How Vision Language Models Are Becoming Identity Forgers' Secret Weapon
Vision language models and generative AI tools have fundamentally transformed identity document forgery from a niche criminal skill into a mass-market threat, enabling attackers with minimal technical expertise to create visually convincing fake documents that bypass automated verification systems. A comprehensive new survey reveals that even the strongest publicly available multimodal AI detection systems fail to catch AI-generated identity documents more than 25% of the time under real-world security conditions, exposing a critical gap between how these systems are tested and how they actually perform in the field.
The shift has been dramatic and measurable. Between 2024 and 2026, an underground platform called OnlyFake sold more than 10,000 AI-generated passports and driver's licenses worldwide at roughly $15 each, with many successfully bypassing Know Your Customer (KYC) verification checks on major platforms. The operator was later arrested and pleaded guilty to the charges. This wasn't an isolated incident. The FBI and FinCEN issued formal alerts in 2024 confirming that criminals were actively using generative AI to manipulate or fabricate identity documents for bank fraud, check fraud, loan fraud, and impersonation.

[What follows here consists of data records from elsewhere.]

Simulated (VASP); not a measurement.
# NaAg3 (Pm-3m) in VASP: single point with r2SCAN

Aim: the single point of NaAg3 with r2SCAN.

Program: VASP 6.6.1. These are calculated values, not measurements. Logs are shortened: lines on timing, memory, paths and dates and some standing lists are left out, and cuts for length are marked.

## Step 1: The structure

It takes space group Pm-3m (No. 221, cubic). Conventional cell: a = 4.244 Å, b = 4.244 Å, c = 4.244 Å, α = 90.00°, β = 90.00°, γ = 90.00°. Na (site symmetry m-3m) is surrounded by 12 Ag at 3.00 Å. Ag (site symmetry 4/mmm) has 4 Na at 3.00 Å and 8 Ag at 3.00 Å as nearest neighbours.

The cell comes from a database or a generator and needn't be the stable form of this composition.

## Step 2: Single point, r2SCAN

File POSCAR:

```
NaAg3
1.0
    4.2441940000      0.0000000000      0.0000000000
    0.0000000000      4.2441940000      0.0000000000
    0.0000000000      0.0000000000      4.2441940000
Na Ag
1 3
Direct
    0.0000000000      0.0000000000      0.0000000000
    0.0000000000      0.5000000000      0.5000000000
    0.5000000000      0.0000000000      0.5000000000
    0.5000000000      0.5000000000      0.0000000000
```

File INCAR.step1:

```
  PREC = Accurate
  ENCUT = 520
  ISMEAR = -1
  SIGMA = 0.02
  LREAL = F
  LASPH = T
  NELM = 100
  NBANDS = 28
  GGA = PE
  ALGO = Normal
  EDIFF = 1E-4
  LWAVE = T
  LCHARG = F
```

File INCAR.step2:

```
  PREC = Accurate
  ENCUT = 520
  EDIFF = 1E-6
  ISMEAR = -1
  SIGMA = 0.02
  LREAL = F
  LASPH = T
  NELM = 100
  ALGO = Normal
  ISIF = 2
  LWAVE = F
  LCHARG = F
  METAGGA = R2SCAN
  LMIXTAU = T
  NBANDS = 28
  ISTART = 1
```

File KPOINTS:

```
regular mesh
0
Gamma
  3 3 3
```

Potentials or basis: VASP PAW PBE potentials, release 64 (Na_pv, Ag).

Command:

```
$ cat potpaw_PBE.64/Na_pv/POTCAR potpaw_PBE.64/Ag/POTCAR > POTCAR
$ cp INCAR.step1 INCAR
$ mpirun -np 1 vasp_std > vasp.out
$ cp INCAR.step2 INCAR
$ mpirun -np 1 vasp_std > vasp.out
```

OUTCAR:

Why Are Vision Language Models So Good at Forging Documents?
The core problem lies in how multimodal AI systems work. Vision language models, which combine image recognition with language understanding, can now synthesize entire identity documents field-by-field with remarkable fidelity. Unlike earlier forgery methods that relied on crude copy-paste techniques or obvious digital artifacts, these systems generate documents that look authentic at first glance because they understand both the visual layout and the semantic content of what they're creating.
The real-world impact has been staggering. In 2024, identity fraud cost approximately $27 billion across 18 million victims in the United States alone. AI-related cybercrime complaints exceeded 22,000 with losses over $800 million in 2025. Globally, synthetic identity fraud surpassed $35 billion annually. In India, a 2025 survey by Forrester and Experian found that 69% of organizations considered their KYC infrastructure inadequate against AI-generated identity documents.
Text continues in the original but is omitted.